Nothing so keeps up the bond of affection between them as this, particularly when both are busy people and see nothing at all of each other during the day, and are often too tired in the evening to speak at all except on the most necessary subjects; and even if they are not tired there are always the boys and girls about, once they have begun to grow up, and there is no time they can call their own—none in which they can talk as they used to do—none in which they can discuss the children’s future or talk about their own plans and hopes and wishes. Of course I am told many husbands and wives are only too thankful to be spared the chance of a tête-à-tête that must be nothing save a bore. I maintain that this is not in the least degree true; that those who have been married many years have far more in common, far more to say to each other, than the young folks just starting on life’s journey can possibly have to say, and that the yearly holiday taken together does more to make the domestic car move along gracefully and lightly than anything else I know. The wife is relieved from the unceasing ordering of the dinner and planning of everything, while the husband once more finds himself responsible for all the little details, and delights once again to have his wife to himself and to look after and wait upon as in the days of old; while the children are safe at their lessons or looking after the house in their absence; and once more there is a real holiday feeling in the air, and they can fancy themselves young and starting on life’s journey hand-in-hand over again. There is nothing so amusing to me as the discovery that grown-up daughters and sons have no idea that their father and mother can really want to be alone together, or that they can possibly prefer each other’s society to that of their friends or their own children. But, my dear young people, it is the case; and though of course your parents are always delighted to have you with them, they do occasionally wish to be alone together. The yearly holiday allows for that, as does an occasional holiday together during the year; and these holidays should never be forgotten or omitted. They should be kept up vigorously, and no blandishments from our children should be allowed to break in upon the solitude à deux—the honeymoon-holiday should be taken together or not at all.
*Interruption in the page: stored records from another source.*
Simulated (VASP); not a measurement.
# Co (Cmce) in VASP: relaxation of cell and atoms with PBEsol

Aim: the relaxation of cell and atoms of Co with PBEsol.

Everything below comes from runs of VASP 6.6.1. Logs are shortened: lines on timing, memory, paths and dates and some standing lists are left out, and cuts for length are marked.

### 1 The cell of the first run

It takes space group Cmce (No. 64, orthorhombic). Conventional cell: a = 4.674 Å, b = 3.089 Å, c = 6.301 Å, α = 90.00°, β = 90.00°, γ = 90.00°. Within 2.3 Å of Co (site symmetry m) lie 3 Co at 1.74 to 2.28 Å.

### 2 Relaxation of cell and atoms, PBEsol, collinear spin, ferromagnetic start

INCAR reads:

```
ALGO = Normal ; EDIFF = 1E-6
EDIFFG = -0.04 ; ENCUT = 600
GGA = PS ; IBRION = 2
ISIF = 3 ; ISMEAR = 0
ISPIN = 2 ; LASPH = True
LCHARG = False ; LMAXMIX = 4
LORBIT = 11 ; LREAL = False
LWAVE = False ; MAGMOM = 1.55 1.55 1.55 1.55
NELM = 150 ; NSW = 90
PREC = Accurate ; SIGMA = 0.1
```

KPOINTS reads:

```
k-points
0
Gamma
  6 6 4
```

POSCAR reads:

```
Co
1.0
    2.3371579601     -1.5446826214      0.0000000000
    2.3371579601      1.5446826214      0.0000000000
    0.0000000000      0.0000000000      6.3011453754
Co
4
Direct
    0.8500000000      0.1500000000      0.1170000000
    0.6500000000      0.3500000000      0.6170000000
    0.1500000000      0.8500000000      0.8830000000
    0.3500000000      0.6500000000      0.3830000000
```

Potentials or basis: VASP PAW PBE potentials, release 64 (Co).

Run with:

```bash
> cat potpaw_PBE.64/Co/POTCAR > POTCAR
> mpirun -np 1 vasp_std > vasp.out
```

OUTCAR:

And now, reluctantly and regretfully, I must say farewell to those with whom I have conversed so long in these pages. I feel this book has not the light-hearted gaiety with which Angelina and Edwin plan out their newly-married life, and with which they start out to furnish their little home, in ‘From Kitchen to Garret;’ but if I am more serious here it is because life grows more serious as one grows older, as one realises how much there is to do and how difficult it is to steer the bark freighted with one’s growing-up children, and with more money to be spent judiciously, a larger house to be managed, so that we may do as much good as we possibly can, so that it may give as much happiness to as many as can be managed, and in some measure so exist as to leave the world immediately within its influence just a little bit better than we found it.
We must realise, wherever we are, that we influence someone, perhaps very many people, either for good or for evil. It is no use to bury our heads in the sand, and pretend that no one need be influenced by us unless they like, and that it is not our fault if they are. It is our fault, and we cannot get rid of our responsibility in this way; while if we boldly accept our fate, and do our duty manfully, we shall have our reward, more especially if we endeavour not to know the ‘best’ people because we crave for social exaltation, and to mix with those who resent our intrusion and laugh at our pretensions, but to associate with those whose noble minds and good thoughts and bright intellects will help our own, and assist us on our mental progress through the world; and to have as friends, not those who can give us dinner for dinner, ball for ball, but those to whom we can give pleasure they would never have did we refuse to open our doors to them, and to those whose large hearts and brilliant minds influence ours for good, and lead us insensibly along a path of peace and safety.
The truest socialism should begin in the perfect home; the socialism which shares or administers but does not disperse or destroy; the socialism which opens the park gates to the poor, or the picture-galleries to those who could never see anything were it not for the action of the owner, that never receives a benefit without in some measure sharing it with a poorer brother, and that finally has a noble end in life; nay, the noblest of all, that of leaving the world a little better for one’s having lived and loved and worked and suffered in it.
By these rules should the home be formed; in these paths should the children be led, who should never be allowed for one moment to despise those they may consider below them in the social scale; who should always be taught to share their flowers, their shells, their holidays and pleasures with others; and who should one and all be brought up to do something in life, something to assist the toiling millions around us, something to do good to someone besides themselves. Of course this is hard and anxious work; work, could we have realised it was before us when we so lightly accepted our fate, and laid together the foundations of a new home, we might never have found courage to take up; but it is the work set before every married man and woman in the world. They can either accept it or reject it; but if they do leave it alone, the undone work will bring its own punishment in the unhappy wicked children, and the wrecked and miserable home that will take the place of that which might have been the home which is the rule, not the exception, in England, and that we can all have if we have powers of endless work in us, and realise from others’ experience what is before us all. Then, when the curtain falls, when the hands part which have held each other so fondly, so faithfully, all through the journey, the worst parts of which have been gilded by the unfailing love which is God’s best gift, the one who goes can go boldly into the darkness, content to leave all to that Higher Power who has helped them so gallantly all through the struggle, while the one who stays knows that the link still binds them together, and will draw them some day back to each other again. When love can do this, when love can build, maintain, and keep our homes together, as love does, and as only love can, who shall dare to sneer and laugh at it, and looking at such homes dare ask sarcastically if marriage be a failure?
Marriage never is, never can be, a failure, if the home is a true home, not an abode of vanity, an entertaining house, for gaiety and waste; and it is to help others just a little more from my own experience of the happiest of all homes—my own—that I have written this other book about the household and all that appertains to it, which I now leave to my good friends and readers, content to feel that they will read me kindly, knowing of old how kind they can be to one who has said as much to them on this all-fascinating subject as I have.